Friday, April 26, 2013

Why Schools Need to Look More Like Offices

I recently had the pleasure of visiting my brother, Zachary Rosenberg, at his law office in downtown Manhattan's Rockefeller Center.  He works for a large firm that currently represents the Madoff victims, among other notable clients.  Besides from feeling a tremendous amount of pride in seeing his goal actualized, viewing his beautiful office, and meeting many of his wonderful co-workers, I was immediately struck by layout of the office.  While the 11th and 17 floors are distinctly more modern, the firm's 9th floor remains cozy and inviting.  The center of the space is actually a "cafeteria" although that is not really the word for it.  It is actually an elegant kitchen with an open and attached area filled with sofas and chairs for people to congregate while eating and share ideas.  There are boardrooms all over and cubicles that are large and open.  Younger associates, like my brother, share offices in many cases, in groups of two.  The overwhelming feeling on this floor is one of openness, dialogue, and increased productivity.

I've noticed the importance of architecture for a while. I remember fondly reading Ayn Rand's Fountainhead during my first year in Israel.  (Yes, I can like her book without agreeing with all that she stands for.)  I agree with her on the notion of man's creative ability being only limited by its imagination and the confines man places on himself.  I've always prefered to visit cities rather than rural areas for precisely that reason.  I like the congestion, I like the noise, and I like the activity.  It makes me feel alive.  I think many people do.  In fact, I was required to take the History of American Architecture at Columbia when I was working on an American Studies degree.  I loved the course enough that I designed my master's thesis around how the architecture of tenements during the turn of the 19th century directly impacted the economic success or failure of immigrants groups living in NYC.
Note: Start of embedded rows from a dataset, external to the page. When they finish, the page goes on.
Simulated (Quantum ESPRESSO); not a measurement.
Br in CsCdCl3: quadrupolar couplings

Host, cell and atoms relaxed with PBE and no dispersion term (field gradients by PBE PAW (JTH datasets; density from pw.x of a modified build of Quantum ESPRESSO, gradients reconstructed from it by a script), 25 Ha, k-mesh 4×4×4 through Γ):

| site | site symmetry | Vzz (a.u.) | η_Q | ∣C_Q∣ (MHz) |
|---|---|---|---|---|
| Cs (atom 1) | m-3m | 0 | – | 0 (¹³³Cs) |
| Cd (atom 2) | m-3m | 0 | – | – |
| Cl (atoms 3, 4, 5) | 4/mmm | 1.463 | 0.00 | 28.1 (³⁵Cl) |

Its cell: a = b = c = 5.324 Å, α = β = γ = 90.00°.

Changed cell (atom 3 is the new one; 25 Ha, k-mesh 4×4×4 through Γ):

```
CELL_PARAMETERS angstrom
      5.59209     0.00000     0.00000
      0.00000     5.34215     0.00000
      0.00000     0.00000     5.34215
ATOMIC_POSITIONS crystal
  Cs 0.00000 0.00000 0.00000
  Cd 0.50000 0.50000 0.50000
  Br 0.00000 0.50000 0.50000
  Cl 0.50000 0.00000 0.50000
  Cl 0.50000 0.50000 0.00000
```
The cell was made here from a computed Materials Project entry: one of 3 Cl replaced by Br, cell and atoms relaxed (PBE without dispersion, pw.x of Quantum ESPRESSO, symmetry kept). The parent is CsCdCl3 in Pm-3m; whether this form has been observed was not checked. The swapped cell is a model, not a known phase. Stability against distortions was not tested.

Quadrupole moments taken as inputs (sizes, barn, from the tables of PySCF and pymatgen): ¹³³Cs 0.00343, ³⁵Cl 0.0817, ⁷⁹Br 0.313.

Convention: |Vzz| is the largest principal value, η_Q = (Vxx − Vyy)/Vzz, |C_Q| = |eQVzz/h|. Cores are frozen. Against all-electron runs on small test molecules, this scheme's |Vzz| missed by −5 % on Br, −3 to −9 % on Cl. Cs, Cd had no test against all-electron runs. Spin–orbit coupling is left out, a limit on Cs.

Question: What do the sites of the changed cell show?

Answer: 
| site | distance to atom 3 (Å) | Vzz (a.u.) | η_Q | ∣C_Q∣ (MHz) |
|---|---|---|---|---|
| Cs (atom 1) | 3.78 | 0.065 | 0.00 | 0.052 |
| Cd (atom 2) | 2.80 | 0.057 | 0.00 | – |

Both Kushner and Noam make the בית מדרש (sort of like a library, but there are tons of long tables for students to learn together and cooperate together in teams of 2 or more) the architectural center of their school.  It's there when you first walk in.  It has both symbolic and practical implications.  It tells the student body that active learning is the central theme of the school, that self discovery is valued, that their voice matters, that cooperation and problem solving are key.  It sends a message that reverberates through the school and carries with the students regardless of where they go.  Practically, it enables students to converse in an open space frequently.  It forces interactions that might otherwise not occur.  It enhances the daily collaboration amongst peers and breaks down a barrier between student and teacher that impedes the learning process.  Instead, the teacher works with the student facilitating the learning, coaching the students, motivating them.

Many offices have had elements of the open floor plan for a while.  SAR takes this concept to an extreme with a completely open school model.  In recent years, I've been told they've put up collapsible walls creating de facto rooms since one large learning space alone became too distracting for most learners and teachers.  I'm not arguing for the SAR open school model.  I'm arguing for a hybrid.  I'm arguing for an office model.  I believe every student needs a "makom Kavoa" set place to call their own.  I want them to value their school building because it will help value school itself.    

Schools need to look like the life students will leave when they go on to the next stage in their lives.  We need to prepare them for careers.  How better than to have them work and play in environments that are modeled after their future jobs?  This idea is not unique or new.  It actually originates from the time when many new schools were build in the 1940's and 50's thanks to growing suburbanization.  At the time, many of our nation's workers were being groomed to go into factory work.  The school with its rigid period, schedule, bell, attendance, tracking, and confined spaces, strict discipline, and clear taylorism inspired model really replicated the reality of the experience students would have once they went off into the work place.   The problem is that today this is not the case.  We simply aren't expecting the majority of our students to go into factory work.  Factories have been shipped out in mass to China and a host of third world nations where they can hire workers for a much lower cost than American's would ever be willing to accept.

My assumption is most of them will be in the sales business in one form or another.  I'm convinced of this.  They will be advertising themselves, marketing themselves, convincing others of their worth as an employee, as a producer, as a creative collaborator   Regardless of their profession, they will need those skills traditionally associated with business.  We all need them.

I've written before about the three zone school with a boardroom, cubicle area, with project room (or Beis Medrash) as center.  It needs to happen.  Private schools might be the first places for this new school to shape, but it needs to trickle down to all schools.  

The current model is actually crippling our children.  It's preparing them for a world that no longer exists, for professions they won't enter.  It's doing more than even this.  It is failing to prepare them for the world they will enter.  The world where they will be competing globally, daily, and with people who because of their less advantaged backgrounds in other nations will be even more motivated to succeed.  We have to act.  We have to do this now.